Jonathan Chait of TNR makes some good points about establishing the baseline for the upcoming Dem debacle:
It's certainly legitimate to question the policies or the tactics of the Obama administration. But in order to have that conversation, you need to begin with a baseline expectation. What sort of performance should we expect normally? Clearly, in the current environment, it's not rational to expect the majority party to escape any losses whatsoever. If you want to blame the Democrats' loss on bad messaging or wimpy policies or rampaging socialism, then you need to establish how you'd expect them to do given normal messaging and policies.
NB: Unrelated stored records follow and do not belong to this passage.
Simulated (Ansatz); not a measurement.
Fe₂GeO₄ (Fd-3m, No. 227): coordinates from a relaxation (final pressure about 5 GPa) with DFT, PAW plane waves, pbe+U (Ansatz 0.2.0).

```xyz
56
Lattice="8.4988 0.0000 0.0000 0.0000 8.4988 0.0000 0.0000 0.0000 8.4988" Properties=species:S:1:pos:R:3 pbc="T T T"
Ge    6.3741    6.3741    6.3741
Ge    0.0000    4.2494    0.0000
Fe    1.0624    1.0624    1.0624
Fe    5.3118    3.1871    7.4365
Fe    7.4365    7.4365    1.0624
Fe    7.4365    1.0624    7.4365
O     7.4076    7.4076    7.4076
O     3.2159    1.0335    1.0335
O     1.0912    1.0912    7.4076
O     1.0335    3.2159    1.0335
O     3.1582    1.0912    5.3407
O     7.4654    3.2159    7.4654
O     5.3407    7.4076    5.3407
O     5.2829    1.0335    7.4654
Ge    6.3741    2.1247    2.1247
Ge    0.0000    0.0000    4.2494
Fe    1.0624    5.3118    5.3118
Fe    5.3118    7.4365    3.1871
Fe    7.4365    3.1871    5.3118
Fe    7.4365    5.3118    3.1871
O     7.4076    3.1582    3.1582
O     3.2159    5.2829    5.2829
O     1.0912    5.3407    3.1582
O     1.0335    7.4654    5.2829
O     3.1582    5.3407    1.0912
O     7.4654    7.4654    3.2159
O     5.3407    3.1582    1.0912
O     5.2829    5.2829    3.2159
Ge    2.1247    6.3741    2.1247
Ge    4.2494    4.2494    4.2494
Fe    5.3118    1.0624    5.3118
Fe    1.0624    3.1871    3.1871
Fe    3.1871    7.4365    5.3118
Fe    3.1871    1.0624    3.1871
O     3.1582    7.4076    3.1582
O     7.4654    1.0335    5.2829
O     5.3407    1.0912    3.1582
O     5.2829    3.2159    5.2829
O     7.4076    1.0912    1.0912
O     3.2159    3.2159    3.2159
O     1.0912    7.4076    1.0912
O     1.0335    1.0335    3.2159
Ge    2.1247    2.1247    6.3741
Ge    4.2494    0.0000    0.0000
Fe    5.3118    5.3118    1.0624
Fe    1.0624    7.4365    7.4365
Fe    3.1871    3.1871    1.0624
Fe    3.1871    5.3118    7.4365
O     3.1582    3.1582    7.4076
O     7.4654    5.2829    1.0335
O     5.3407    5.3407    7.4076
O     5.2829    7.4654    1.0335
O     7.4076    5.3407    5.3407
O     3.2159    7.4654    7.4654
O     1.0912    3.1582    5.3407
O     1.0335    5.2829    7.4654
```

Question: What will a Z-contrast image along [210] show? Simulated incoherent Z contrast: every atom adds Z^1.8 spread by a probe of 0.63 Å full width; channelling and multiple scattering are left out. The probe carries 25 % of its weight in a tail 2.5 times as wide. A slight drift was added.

Political scientist Douglass Hibbs has a model of the election. It takes account of three factors:
1. The presence of a midterm election, which generally results in losses for the president's party.
2. The incumbent party's "exposure" -- the more seats you hold, the deeper into hostile territory you're stretched, and the easier it is to lose seats.
3. Personal income growth, which heavily influences out-party behavior.
The model does not include presidential approval rating. Indeed, it doesn't include anything other than structural factors. That model predicts the Democrats will lose 45 seats in the House.
If those predictions pan out Obama and Team Progressive will have underperformed by only a few seats. Now taking a step back, one might wonder whether there was really nothing the Dems could have done to improve the economy (which would have improved personal income growth). Saying that the Democrats will lose seats because they will take the blame for a weak economy sidesteps the question of whether that blame is fairly placed. No one thinks that the President has total control over the economy, but would Mr. Chait really argue that the current state of the economy is utterly divorced from anything Obama might have done about it?
But that is not what struck me about this modeling! What struck me about the data fitted to years past (in the Hibbs paper), is that there was *no* Watergate effect in 1974 and *no* impeachment effect in 1998.
By way of contrast, Republicans did out-perform the model in 2002 and under-perform in 2006; both results could fairly be attributed to terror and Iraq (but see below).
Republicans also underperformed by about 20 seats in 1970, which I would attribute to Cambodia and Kent State. In 1994, Republicans outperformed by (approximately) a dozen seats, which may be a useful guide to the likely direction and magnitude of mis-estimation this time around.
Still, I remain deeply suspicious of a model that is telling me that the resignation of a President in 1974, or the impeachment of one in 1998, had no impact on the subsequent midterm elections.
Oh well - Prof. Hibbs has been doing this for a long time.
SELF-QUIBBLE: Matching under-performance and over-performance with non-economic news (as I did above for 1970, 2002 and 2006) makes a certain sense, since this model does not specifically incorporate other variables (Hibbs did make a Presidential "Bread and Peace" model).
On the other hand, every day the financial news includes some good news, some bad news, and the reported market movements. Sometimes there is an obvious connection; other days, what is obvious is that the reporter simply said, hmm, the market went up so I guess the good news was the driver. And maybe it was, or maybe the driver was something overlooked by reporters but not investors.
BONUS QUIBBLE: Just to stick with Watergate, the 1974 data point was used to estimate the model parameters, so in effect, 1974 dragged the model towards itself. Maybe the model result would be quite different and there would be an obvious 'Watergate effect' if 1974 had been held out of the data used to estimate the model. Or maybe the weak economy in 1974 created an environment in which Nixon's opponents could force him to resign and in 1999 Clinton survived due to a strong economy bouying his popularity.